Cover Letters: Taking a Pay Cut

If you're OK with a pay cut, then say so and explain why.

by Donna Svei on August 12, 2013

A recent survey found that 68% of Americans would take a pay cut for more satisfying work and that almost 25% of workers would take a BIG pay cut. Even so, employers often balk at hiring people for less than they have been making because they fear they will leave when they find a better job.

But what if you’re really willing to make less? Then address the concern head on.

One of my clients is making a change to more rewarding work. The change will entail a big pay cut. I love the words she used to describe this in a recent cover letter to a hiring manager. Shared with her OK, here is the paragraph she used to address possible concerns about her pay:

I know that a move to [type of job] will mean a significant cut in pay for me, but I am now in a position where I don’t need to make as much money as a [current title] at [current company] makes. Rather, I’m looking to make the most of everything I’ve learned over the past X years by bringing it all together and applying it as a [title] in the [name] field.

Simple, direct, and honest. She shares that she can afford a pay cut and her motivation for taking the cut. As a recruiter, I find her explanation more than adequate.  Because of this, I wouldn’t consider pay a negative in recruiting her – as long as the new job fits the career change she wants to make.

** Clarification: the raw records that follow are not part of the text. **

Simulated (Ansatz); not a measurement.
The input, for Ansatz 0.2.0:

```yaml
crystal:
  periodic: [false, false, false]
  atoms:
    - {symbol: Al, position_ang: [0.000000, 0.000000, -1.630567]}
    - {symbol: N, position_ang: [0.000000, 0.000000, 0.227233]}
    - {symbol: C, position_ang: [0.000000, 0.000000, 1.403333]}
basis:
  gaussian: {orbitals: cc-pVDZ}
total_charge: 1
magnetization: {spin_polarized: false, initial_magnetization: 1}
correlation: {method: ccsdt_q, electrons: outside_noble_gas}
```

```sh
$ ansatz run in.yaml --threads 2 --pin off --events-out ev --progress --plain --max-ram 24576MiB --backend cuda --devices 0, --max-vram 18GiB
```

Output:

Whether you’re making a voluntary or involuntary job change, if it clearly involves a pay cut, let recruiters and hiring managers know up front you’re OK with that and why you’re OK with that.

I write executive resumes and LinkedIn profiles. Save time. Get hired. Email me at donnasvei@gmail.com or call me at (208) 721-0131. 

Image © kentoh – Fotolia.com

{ 2 comments… read them below or add one }

Diane August 13, 2013 at 11:25

What about cases in which the individual is over 50-55+, has had his/her position eliminated due to reduction in force and wants to heed the advice of being unemployed for as short a time as possible. If it’s the right job in the right organization and s/he can genuinely express enthusiasm and convey expertise that fits the employer’s needs, what could s/he write about salary if they are sincerely willing to take a pay cut? Willing is not the same as being happy or thrilled about it………

Hi Diane,

I think if someone’s willing, but not happy, to take a pay cut they might leave as soon as they find another position.

However, if that’s not the case, then say something like this:

“I know that a move to [type of job] will mean a significant cut in pay for me, but I am now in a position where I don’t need to make as much money as I made as a [former title] at [former company]. Rather, I want to work. I’m not a stay-at-home type of person. I have enjoyed just about every job I’ve ever had, at whatever level, and have always given my employers excellent performance in my responsibilities. In case you’re worried that I would come up to speed and then leave for a higher paying job, I’m willing to make a time commitment to your company if I come to work for you.”

I hope that’s helpful. It would get my attention in a good way.

Donna

Sid August 15, 2013 at 14:05

I think that the comments are not backed with any sound facts at all. If enough employees have a modest lifestyle and they have a mortgage (rent), car payment (lease) and fixed obligations and perhaps educational responsibilities, loses a position that pays those bills, then it would be very foolish for the employee to take a pay cut. This is bully tactics from an insensitive employer. That is certain failure for the employee and most probably for the employer in the long run. Bad Business! This is like a vendor selling a product for less than they pay for it. Thats good business? How long will it be before the entire economic structure collapses in failure?

Hi Sid,

I appreciate what you’re saying. Some people are blessed enough to earn enough that they determine what “enough” is for them in terms of financial income and security. If they’re willing to take a job they think will give them more non-financial fulfillment, that’s their decision to make.